Discrete time queue markov chain Consider  a  queue  at  a  counter,  in  which $X_n$ denotes the number of customers who are either waiting or being served at time $n$.Suppose $Y_{n+1}$ new customers join the queue between $n$ and $n+1$, and whenever $X_n > 0$, $Z_{n+1}$ customers are processed and leave the queue.
(a) Suppose we assume that $X_0,Y_1, Z_1, Y_2, Z_2,...$, are all mutually independent.  Assume in addition that ${Y_i}$ are independent and identically distributed Bernoulli $(p)$ random variables for some $p∈(0,1)$, and suppose that ${Z_i}$ are independent  and  identically  distributed  Bernoulli  $(q)$ random  variables for some $q∈(0,1)$, with $p <1$.  Find the stationary distribution $π$ for the Markov chain ${X_n}$.  Is it unique?
(b)Compute $E_π[X_n]$, where $E_π$ denotes the expectation of $X_n$ given that the initial distribution of the chain $X_0$ is given by the stationary distribution $π$ computed in (a).
What I have so far is that $X_{n+1} = X_n + Y_{n+1} - l_{X_n>0}Z_{n+1}$, where l is the indicator function. In a stationary distribution $π$ for Markov Chain $X_n$, $π = π*P$. I am given that $Y_i$ and $Z_i$ are Bernoulli random variables, but I am unsure how to put together this information to create the transition probability matrix $P$ and then find the matrix $π$ made invariant by $P$. 
For part b, I am not too sure how to find $E_π[X_n]$. I was thinking that because it is invariant, I could turn $X_{n+1} = X_n + Y_{n+1} - l_{X_n>0}Z_{n+1}$ into $X_{n} = X_{n-1} + Y_{n} - l_{X_{n-1}>0}Z_{n}$ and then find $E[X_{n} = X_{n-1} + Y_{n} - l_{X_{n-1}>0}Z_{n}]$.Because I know that $Y$ and $Z$ are mutually independent, We can do: $E[X_{n}] = E[X_{n-1}] + E[Y_{n}] - El_{X_{n-1}>0}Z_{n}]$. So, $E[X_{n}] = E[X_{n-1}] + p - El_{X_{n-1}>0}Z_{n}]$. I know that the $E[Z_n] = q$, but I don't know how to simplify from what I currently have or what $E[X_{n-1}]$ is. 
 A: Your very first goal should be to turn this description into a Markov chain. You know the states of the Markov chain: at any time, there can be $0, 1, 2, 3, \dots$ customers in the line. So it remains to figure out the transition probabilities.
Suppose that at step $n$ there are $X_n=k$ customers in the line. Then at step $n+1$, three things can happen:


*

*With probability $p(1-q)$, $Y_{n+1} = 1$ and $Z_{n+1}=0$: one customer joins the line and none leave. So at step $n+1$ there will be $X_{n+1} = k+1$ customers in the line.

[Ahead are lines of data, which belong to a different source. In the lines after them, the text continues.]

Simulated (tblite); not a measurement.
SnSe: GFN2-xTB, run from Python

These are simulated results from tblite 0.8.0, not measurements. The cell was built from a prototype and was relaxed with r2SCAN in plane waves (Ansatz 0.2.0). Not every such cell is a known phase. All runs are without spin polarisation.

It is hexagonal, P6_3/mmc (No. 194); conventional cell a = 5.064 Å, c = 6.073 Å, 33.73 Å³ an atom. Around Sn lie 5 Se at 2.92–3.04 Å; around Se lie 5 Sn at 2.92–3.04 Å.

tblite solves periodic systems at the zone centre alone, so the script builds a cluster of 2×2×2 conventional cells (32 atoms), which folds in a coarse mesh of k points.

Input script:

*With probability $(1-p)q$, $Y_{n+1} = 0$ and $Z_{n+1}=1$: no new customers arrive, but one customer leaves. So at step $n+1$ there will be $X_{n+1} = k-1$ customers in the line.

*Otherwise, either nothing happens, or one customer arrives and another leaves; in either case, $X_{n+1} = k$.


Only if $X_n = 0$ do we do something else. In this case, we simply have a probability $p$ of having $X_{n+1} = 1$, and a probability $1-p$ of having $X_{n+1} = 0$.
Altogether, the Markov chain looks like:

(I have left the loops unlabeled; at every state, there's some probability of staying in that state which can be inferred from the probability of leaving it.)
Now you can proceed with actually solving the problem. You could write down the transition probabilities in the variables $\pi_0, \pi_1, \pi_2, \dots$; there will be infinitely many equations, but almost all of them will be very similar.
An alternate approach is to use the time-reversibility equations. In these case, these say that the fraction of transitions going from state $k$ to $k+1$ (which is $\pi_k$ times the transition probability $P_{k,k+1}$) is equal to the fraction of transitions going from state $k+1$ to $k$ (which is $\pi_{k+1}$ times the transition probability $P_{k+1,k}$). Solving these is much more straightforward: you immediately get an expression for $\pi_1$ in terms of $\pi_0$, $\pi_2$ in terms of $\pi_1$, and so on.
Finally, once you've solved for the stationary distribution, you should have
$$
   \mathbb E_{\pi}[X_n] = \sum_{k=0}^\infty k \cdot \pi_k.
$$
This does not depend on $n$: if you start by sampling $X_0$ from the stationary distribution $\pi$, then $X_1, X_2, \dots$ should also all follow the stationary distribution.